Here are my problems:

I can't find anything about the universal property of truncation in the library.

The proof gets very technical and even in the Agda and Lean implementations it is slightly clearer. We might be able to shorten this proof but it seems to me this kind of proof technique isn't very well supported.

In Brunerie's thesis for example there is a short and sweet proof of this face:

"What we want to prove is a mere proposition depending on a : A. Given that A is pointed and 0-connected, it is enough to prove it for the base point a. But the functions mu(a, -) and mu(-,a) are both equal to the identity function, hence they are equivalences."

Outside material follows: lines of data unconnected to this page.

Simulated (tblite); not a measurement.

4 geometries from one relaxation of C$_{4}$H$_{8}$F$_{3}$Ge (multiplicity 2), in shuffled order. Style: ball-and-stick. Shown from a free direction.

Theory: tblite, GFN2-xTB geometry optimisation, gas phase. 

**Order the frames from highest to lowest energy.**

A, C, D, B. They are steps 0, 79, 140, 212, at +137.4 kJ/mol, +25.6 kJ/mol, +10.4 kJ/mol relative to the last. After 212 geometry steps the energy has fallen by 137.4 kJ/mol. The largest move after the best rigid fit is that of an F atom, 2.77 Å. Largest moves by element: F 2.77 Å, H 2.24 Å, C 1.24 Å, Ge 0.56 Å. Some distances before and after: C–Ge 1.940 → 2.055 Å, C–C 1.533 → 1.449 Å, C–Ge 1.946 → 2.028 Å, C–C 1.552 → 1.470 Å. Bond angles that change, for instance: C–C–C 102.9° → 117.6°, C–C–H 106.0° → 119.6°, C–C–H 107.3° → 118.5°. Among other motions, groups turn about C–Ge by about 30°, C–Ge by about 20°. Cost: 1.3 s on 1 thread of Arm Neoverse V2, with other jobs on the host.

What can we do so that we don't have to jump through this many hoops to say the above in coq?

[mikeshulman]

i'll look at the rest of it when I have a chance, but your lemma is conn_point_incl in HIT/Connectedness.v.

[mikeshulman]

Ok, here's how I would do it:

  Lemma mu_l_equiv' `{Univalence} : forall (a : A), IsEquiv (mu a).
  Proof.
    refine (conn_map_elim -1 (unit_name id) _ _).
    refine (conn_point_incl id).
    exact _.                    (* Why didn't Coq find this? *)
    intros _.
    refine (isequiv_homotopic idmap _).
    intro a; symmetry; apply left_id.
  Defined.

I think that's a pretty clear translation of Brunerie's proof. (Not sure why Coq didn't find the instance of HSpace, though.)

[Alizter]

That's working nicely thanks!

That is a bit strange why Coq couldn't find it though.

I have my Hopf fibration formalisation here.

I am stuck on this supposedly simple lemma of showing susp is a special kind of pushout.

 (** The suspension ΣX can be written as a pushout: 1 ⊔_X 1 **)
  Lemma susp_equiv_pushout : Susp X <~> pushout (@const X _ tt) (const tt).

at ln 180.

After that I have

• The total space of the pushout fibration is the pushout of the total spaces of the components (ln 84)
• Compute the fiber and total space of the hopf construction as A and A*A (ln 218).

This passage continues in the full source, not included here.